Anne Kabagambe: "We should aim even higher"

Anne Kabagambe, Director of Cabinet and Chief of Staff, was born in Kisoro, in southwestern Uganda. Growing up, she spent her formative years in Uganda and the United States, where she attended the University of California, San Diego, and Columbia University in New York, studying international relations and economics. Anne later pursued a second master's degree in public policy at George Washington University in Washington, DC mid-way through her career at the Bank. Anne's first job was representing the City of New York at trade and investment opportunities overseas in China, India and the Middle East.

What woman or women influenced you most in your life and career?

I've always been influenced by women who have wanted to make a difference in the political arena. So the woman who comes to mind immediately is Liberian President Ellen Johnson Sirleaf. I first met her in Abidjan, Côte d'Ivoire, after her service as Finance Minister in her country. She had this absolute confidence that there is nothing a woman cannot do; and there was no doubt in my mind that she was going to be a force to reckon with in the political future of her country.

What place does the promotion of the status of women occupy in your division/department?

There are twelve departments within the Presidency complex (UPRST), out of which five are headed by women: IACD (Integrity and Anti-Corruption), TRIB (Administrative Tribunal), OMBU (Ombudsman), SEGL (Secretary General) and SAPR (Chief of Staff and Director of Cabinet). I would be the first person to say that we should aim even higher, and that there is a lot more work to be done. But this should not simply be the promotion of women at the workplace and within their job responsibilities, but also the promotion of their overall well-being at home and with their families.

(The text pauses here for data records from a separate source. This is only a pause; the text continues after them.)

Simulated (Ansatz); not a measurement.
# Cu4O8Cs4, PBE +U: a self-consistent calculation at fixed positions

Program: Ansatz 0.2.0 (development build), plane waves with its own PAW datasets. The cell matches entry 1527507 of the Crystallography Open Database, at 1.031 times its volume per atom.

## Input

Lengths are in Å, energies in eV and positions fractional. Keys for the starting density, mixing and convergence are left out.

Word of advice for women today?

My advice to the women in the Bank is to read the book Lean In by the CEO of Facebook, Sheryl Sandberg. I hope this is timely advice since the book will be out on the market this coming week. Sandberg addresses the challenges faced by women in the workplace and "the invisible barriers" that hinder career progress. I would like to especially recommend the book to the members of the Women's Network who may consider setting up its own "Lean in Circle" as a support group. In my judgment, this is a modern equivalent of The Feminine Mystique by Betty Friedan, which was considered revolutionary at the time.

Nnenna Nwabufo: "We must remain humble despite the heights we attain"

Nnenna Nwabufo, Director of the Strategy and Budget Department, was born in Nkwerre, in Eastern Nigeria, and grew up in Enugu and Lagos, Nigeria's former capital and the country's commercial capital. Nnenna studied at the University of Lagos and Henley Management College in Henley-on-Thames, United Kingdom. She holds an MSc in Economics and an MBA. Nnenna's first professional job was with Chase Manhattan Bank in Lagos, where she started out working in Operations, reporting on letters of credit issued and paid, before moving to the Budget Department and later to the Treasury Department.

What woman or women influenced you most in your life and career?

I have been influenced both by many men and women. All around me and everywhere I go, I am influenced when I see good, humble and hard-working people.

What place does the promotion of the status of women occupy in your division/department?

Unfortunately, out of 26 staff members in COBS only four (15 per cent) of us are women.

Fortunately, we are expecting another woman to join us by the 1st of April. Despite this fact, I am happy to be leading the team and would definitely provide encouragement to the women members of the team to put in their best professional performance on the job. They have to be ready to compete for good opportunities to improve their status both in the department and the Bank at large. And, of course, whenever there are vacancies, we have to ensure that women candidates that qualify are given a fair chance.

Word of advice for women today?

Let us be hard-working, focused, friendly, respectful and supportive to one another. Above all, we must remain humble despite the heights we attain.